WASHINGTON -- The U.S. Supreme Court may not be done with the Affordable Care Act yet.
With appellate courts reaching opposite conclusions on the same day about a crucial financing provision of the 2010 law, a third showdown before the justices is probable.
Splits among the federal circuits have preceded previous high court rulings on the Affordable Care Act. In 2012, the law was narrowly upheld when the court ruled Congress has the power to make Americans carry insurance or pay a penalty. Last month, the court said private companies can claim a religious exemption from a requirement that they offer birth-control coverage.
"If there's a split, the Supreme Court will definitely take it," said Walter Dellinger, a former solicitor general during the administration of President Bill Clinton. He declined to forecast how the court might rule. Cornell University law professor Michael Dorf said that if the Supreme Court hears the matter, the same justices who upheld the law two years ago will probably do so again.
The split turns on a section of the act about whether tax subsidies are available to needy participants in the federal health plan exchange, which covers 36 states that don't have their own. A Washington court Tuesday struck down an Internal Revenue Service rule providing such subsidies, saying the act clearly restricts the benefit to the 14 state-run marketplaces.
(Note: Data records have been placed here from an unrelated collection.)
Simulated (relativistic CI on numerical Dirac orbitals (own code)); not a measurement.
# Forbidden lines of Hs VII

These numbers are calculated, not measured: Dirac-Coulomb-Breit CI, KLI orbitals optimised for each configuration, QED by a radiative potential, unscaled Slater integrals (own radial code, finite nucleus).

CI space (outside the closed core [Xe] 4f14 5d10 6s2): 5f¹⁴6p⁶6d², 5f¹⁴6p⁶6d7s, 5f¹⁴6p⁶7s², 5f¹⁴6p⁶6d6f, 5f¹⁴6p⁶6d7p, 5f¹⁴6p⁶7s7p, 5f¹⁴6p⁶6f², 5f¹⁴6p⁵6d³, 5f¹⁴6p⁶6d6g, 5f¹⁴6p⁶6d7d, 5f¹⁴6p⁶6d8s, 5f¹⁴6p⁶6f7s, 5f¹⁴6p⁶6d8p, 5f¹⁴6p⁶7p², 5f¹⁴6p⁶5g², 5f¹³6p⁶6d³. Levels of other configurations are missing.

A few hours later, a Virginia court held that, while the language of the health care law is ambiguous, the IRS had the discretion to write rules for it.
The Obama administration said it would ask a larger panel of judges to review the Washington court's decision. Dellinger said that, if the full District of Columbia Circuit aligns with its brethren in Virginia, the Supreme Court "could just leave this alone where Congress intended it."
Dorf said the Washington court is "reaching."
"Congress could not have possibly intended that there be no subsidies on the federal exchanges," he said.
Tuesday's rulings apply to a portion of the law making financial aid available to income-qualified people who buy their health insurance on a marketplace "established by the state."
The government contends that, when considered with other parts of the law, this language covers marketplaces set up by states themselves -- and by the federal government when it acts in place of states.
The IRS in May 2012 issued a rule making that point explicit. Financial aid, in the form of tax credits, would be available for taxpayers who obtain coverage on the federal exchange because that "is consistent with the language, purpose and structure" of the Affordable Care Act, according to the regulation.
If the Washington ruling is upheld, it may hamstring the health law since the plan's success turns on enlarging the pool of the insured, including those who need financial aid, to cover insurance costs for those who are ill.
Of the more than 8 million people who picked an insurance plan on the exchanges from October through April 19, 5.4 million selected one from the federal marketplace, according to a report by the U.S. Department of Health and Human Services.
The HHS report also showed that 85 percent of those picking a plan qualified for subsidies that reduce their premiums.
The Washington court is applying an extreme form of legal reasoning called "textualism," in which they simply apply the meaning of a statute's words as written, and not to fulfill the statute's purpose, Dorf said.
"If there's not an en banc reversal at the D.C. Circuit, the Supreme Court has to take the case," Dorf said. "This is too important an issue just to leave it there."
If they do so, Dorf said, he forecasts that the same justices who ruled in favor of the Affordable Care Act in 2012 may do so again, "and Obamacare lives to fight another lawsuit."
Dellinger was more blunt.
'This challenge turns law into a perverse game, a game in which litigants seek to deny health care coverage to millions of working class Americans by coming up with pettifogging arguments designed to defeat what the elected representatives clearly sought to accomplish,'' Dellinger said in a phone interview. "The Congress that passed the Affordable Care Act could not have intended utterly absurd result, much less unambiguously required it."
A 2013 ruling written by Justice Elena Kagan, who was in the majority that upheld the health care law the year before, may foretell a negative result for supporters of the health law.
In Michigan v. Bay Mills Indian Community, Kagan wrote "this Court does not revise legislation, as Michigan proposes, just because the text as written creates an apparent anomaly as to some subject it does not address."
Unlike Tuesday's cases, though, the Michigan decision didn't involve a federal agency's interpretation of a law passed by Congress.